Outi Pieski: “This powerful matriarchal group of foremothers are ready to return back home”

Outi Pieski: “This powerful matriarchal group of foremothers are ready to return back home”

Outi Pieski‘s text from the opening of the exhibition The 47 Most Wanted Foremothers.

“The guiding drumming is not reaching into our ears from the museum cellars. We cannot hear our ancestors whispering under the earth because their heads are stolen. How can we relearn the healthy way of living when we are missing guidance from our ancestors? The museum belongings are our dictionaries, our guiding books for how to live as human beings in reciprocity with nature. 

My visit to the British Museum collection was in the year 2018 together with researcher Eeva-Kristiina Nylander (formerly Harlin) when we went to visit the old Sámi women’s hat called ládjogahpir as a part of our interdisciplinary rematriation project Máttaráhku ládjogahpir – Foremother’s Hat of Pride. One result of this project is this work, 47 Most Wanted Foremothers, which is an inventory of most of all known 60 ládjogahpirs in European museums. One of them lies in the British Museum cellars. 

I felt extremely happy and privileged to be able to enter this hidden world of treasures. But at the same time, I felt deep sorrow and anxiety in my chest. Researching the ládjogahpir hat was for me a long-awaited visit to meet the foremother. At the same time when I felt a deep warmhearted connection with the belonging, I got a sharp feeling of alienation towards my ancestors, after so many breaks and oblivion the colonial past has made between us. I was sorry for myself, not having been capable of understanding all the messages the foremother was telling me, throughout the belonging. And sorry for the dearest foremother not being able to take part in her descendants’ everyday life. 

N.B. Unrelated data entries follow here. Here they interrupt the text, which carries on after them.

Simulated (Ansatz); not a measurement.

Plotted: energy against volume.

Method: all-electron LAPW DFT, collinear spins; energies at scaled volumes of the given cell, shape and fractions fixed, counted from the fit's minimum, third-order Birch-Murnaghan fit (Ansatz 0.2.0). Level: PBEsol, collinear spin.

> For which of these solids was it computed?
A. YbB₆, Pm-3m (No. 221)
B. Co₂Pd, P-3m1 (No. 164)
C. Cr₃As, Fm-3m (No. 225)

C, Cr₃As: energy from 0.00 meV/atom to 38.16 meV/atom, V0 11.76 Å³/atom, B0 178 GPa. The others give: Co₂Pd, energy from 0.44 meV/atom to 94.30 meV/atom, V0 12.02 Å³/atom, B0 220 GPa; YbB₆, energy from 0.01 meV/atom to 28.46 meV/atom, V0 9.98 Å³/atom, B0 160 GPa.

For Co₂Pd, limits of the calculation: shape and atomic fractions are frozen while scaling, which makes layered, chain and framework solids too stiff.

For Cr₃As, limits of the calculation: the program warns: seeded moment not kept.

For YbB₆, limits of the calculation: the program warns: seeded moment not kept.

Every nation has a right for its own history. The hidden and non-spoken Sámi history has made us partly lose our memory, and therefore has endangered our ability to build our society towards the future. The Sámi belongings are scattered around the European museums and only a small number can be publicly displayed when the rest are lying in cellars. Those old objects are really rare and true treasures from our early ancestors. This means that to a large extent today’s Sámi societies need to live without access to their cultural heritage. 

Decolonisation is a question of real acts, questions of land and water. So is repatriation a real act, not a symbol or a metaphor. In some museums like in the Finnish National Museum and in The Norwegian Museum of Cultural History the repatriation of Sámi belongings is running. Many European museums, like the British Museum, should follow this path that is already halfway walked. There is a big need to indigenise museums on many levels. 

Rematriation starts from where repatriation does not reach. Rematriation is the resocialization of Sámi belongings, an act to make the belongings become a part of the living Sámi society, as researcher Eeva-Kristiina Nylander describes it. The belongings are forwarding messages across generations and actors in re-remembering, re-educating and communal healing. The project Foremother’s Hat of Pride is an example of the rematriation process, where we can rebuild our Sámi societies by working collectively with our ancestral belongings. There is a huge need for this kind of healing and learning processes in Sápmi. That is why we need to get our belongings from museum cellars back home to Sápmi. This powerful matriarchal group of foremothers are ready to return back home.”